On May 23rd, the Office of Management and Budget approved a new rule for US visa applicants, requiring in some cases additional biographical information. Among the new questions to be asked of visa applicants is their social media handles going back the past five years. There is some uncertainty whether this also applies to H1B visa applicants, but aspiring foreign workers may want to prepare to divulge their Facebook, Twitter and other social media identities, or face delays or even denial of their petition.
What are the New Questions Being Asked?
The questions are part of a new form being used now at consulates worldwide for any US visa. This is a supplemental form DS-5535 to cover these specific areas. Here is a quick summary of information that can now be requested:
- All prior passport numbers, even for expired passports and those from other countries other than your home country
- Names of all spouses, former spouses and domestic partners
- Five years of social media handles, content, posts and photos
- Email addresses and phone numbers for the past five years
- 15 years of biographical information (addresses, work history and travel, including source of funding for travel)

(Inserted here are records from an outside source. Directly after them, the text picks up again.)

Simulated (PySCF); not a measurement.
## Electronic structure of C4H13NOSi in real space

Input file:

- Names and dates of birth of all siblings and children
To summarize: they can ask you almost anything…
According to Rueters, “Officials will request the additional information when they determine “that such information is required to confirm identity or conduct more rigorous national security vetting.”
The new rules and questions were granted emergency approval to implement right away, but are only in place for six months. Formal approval would extend that time period to three years, but for now all visa applicants have to expect to be able to provide that information. It is voluntary unless specifically requested by the consular officer reviewing your application, but places all the discretion in the hands of the reviewing officer, so there is no way to know if you will be asked these questions.
Does This Apply to H1B Visa Applicants?
At first, the new questions seem to primarily apply to visitors to the US. Naturally the open question is whether these new questions apply to H1B visa petitions. The supplemental questionnaire does not distinguish or list which types of visas will be subject to additional scrutiny.
For now, H1B applicants should assume the answer is yes, since most H1B petitions are reviewed by the consulate in your home country along with the in-person interview. This rule gives the officer the option of bringing up those questions in the interview. So, this would also apply to any H1B visa petitions that are under review currently this season.
Honesty is Essential if Asked to Provide the Supplemental Information
As with any visa-related document, accuracy is essential. Even simple mistakes or a poor memory of your Twitter handle five years ago could be grounds for denial. Underscoring the need for honesty is the fact that border control and immigration officers can require you to give your password to your phone or other electronic devices, and can quickly scan for any inconsistencies.
While some applicants for non-immigrant work visas may see the new rules as intrusive or unnecessary, they should note that the Trump administration is serious about taking steps to limit any security threats. They are really not that interested in whether you think it is fair to give up your social media privacy, as that is now the price you pay to enter the US to work, travel or live.
This new rule was fast-tracked, and was approved despite vocal opposition. In short, if you are a current H1B visa applicant you should begin to assemble the information requested on Form DS-5535. With a Google search you may find a screenshot or PDF of the form, but as of now it is not available on US government sites.